I'm saying this as a data point for people just getting started who might be nervous about asking for payment up front. If we'll do it, I'm sure many other people will too. It's a reasonable request.
On the other hand, just so you know: we never ask for payment up front for our services, ever. That's because we'd almost never get it. Most companies with in-house finance and/or counsel aren't going to pay you anything in advance.
If I were freelancing, I'd ask for up-front payment, but I'd let the issue drop for any company I knew was large/established enough to pay me; if I was in a relationship with such a company and doubted the project really had legs, I'd just walk from the project.
Since a lot of contract work is time-sensitive, waiting for payment to clear before starting work or handing over an initial milestone might not be an option. There's a tension between the desire to make a good impression on a first-time client and the desire to make sure they're not taking you for a ride.
Fortunately there are often warning signs when a client is going to be particularly difficult, and there are far more decent clients than unsavory ones.

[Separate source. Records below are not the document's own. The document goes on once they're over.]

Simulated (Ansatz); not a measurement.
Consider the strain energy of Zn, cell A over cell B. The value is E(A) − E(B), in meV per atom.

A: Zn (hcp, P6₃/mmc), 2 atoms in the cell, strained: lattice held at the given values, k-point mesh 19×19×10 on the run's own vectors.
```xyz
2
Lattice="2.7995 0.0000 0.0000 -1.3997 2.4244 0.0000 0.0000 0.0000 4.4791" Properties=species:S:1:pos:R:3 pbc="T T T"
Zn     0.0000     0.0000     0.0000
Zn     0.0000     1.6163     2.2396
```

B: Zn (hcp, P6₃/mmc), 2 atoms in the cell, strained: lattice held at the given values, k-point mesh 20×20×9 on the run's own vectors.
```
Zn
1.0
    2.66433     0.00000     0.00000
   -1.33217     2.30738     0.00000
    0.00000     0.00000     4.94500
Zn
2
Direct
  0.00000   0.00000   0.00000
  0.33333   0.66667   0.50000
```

At my first contracting gig using a body shop way larger than I was, well, they'd kinda sort of start thinking about paying me 30 days after they got my net 30 invoice. This /really/ bothered me. In fact I made a lot of unprofessional noise to the client, and ended up staying home, once, until they paid me. The thing was, I was really worried that they weren't going to pay me at all.
It did not occur to me that this was just standard operating practice, and that they were planning on paying me; they just wanted to stretch it out a bit.
In any case, yeah: some of your best clients will do a terrible job paying you on time. 'slife in the big leagues.
It was, however, a reputable, well known firm and I had no reason to believe that they where playing games or trying to bullshit me.
I was right and got payed in full when the glitches got ironed out. Nevertheless, it was a tad annoying and part of the perils of a freelancer, I guess. Thankfully, while being persistent with their accounting department I never blew up and always stayed civil.
Very much second that setting up the invoicing for a new supplier can take time, especially at multinationals or other large firms. I can understand this due to the fact, that procurement is one of the most sensitive areas when it comes to fraud and dodgy invoicing. Thus firms set up a lot of safeguards before actual money flows.
* Refuse to sign unless the BigCo agrees to your payment terms.
* Actually expect the BigCo to perceive time elapsing in a way that will get you paid in 30 +/- small n days.
They won't get offended when you ask for net+15. They might even agree. But you're getting paid when the stars align, not when you think the contract says you're getting paid. Established consultancies devote a small but palpable bit of effort managing this issue.
I asked for clarification, and they were apologetic about it. They could only run payments on a 60 day schedule. Solution: I billed net-30, 15% monthly surcharge for late payments, which they happily paid.
The lesson was that sometimes a client has no choice but to drag their feet, so be sure to give them that option (for a fee).
Sums up my life as a contractor. The most profitable projects were also the most time-sensitive(the start now types).
Then again, I sucked at this. And so I took my first full-time job.
Once we've worked together, I'm happy to pay 100% upfront for anything < $2k. Its an easy (~free) way to improve the relationship. I recommend it to anyone who contracts out.
On the other side, we usually ask for 50% from new clients, but will let it drop if there's a good contract in place and/or we've worked together a bit. Much more concerned with getting paid than cashflow.
Agree that big companies are never going to pay upfront, it will be net 30 at best, take it or leave it. But never do anything on net 30 without a purchase order (PO). It can take a while (months, damn the invoice date) but you'll get paid eventually.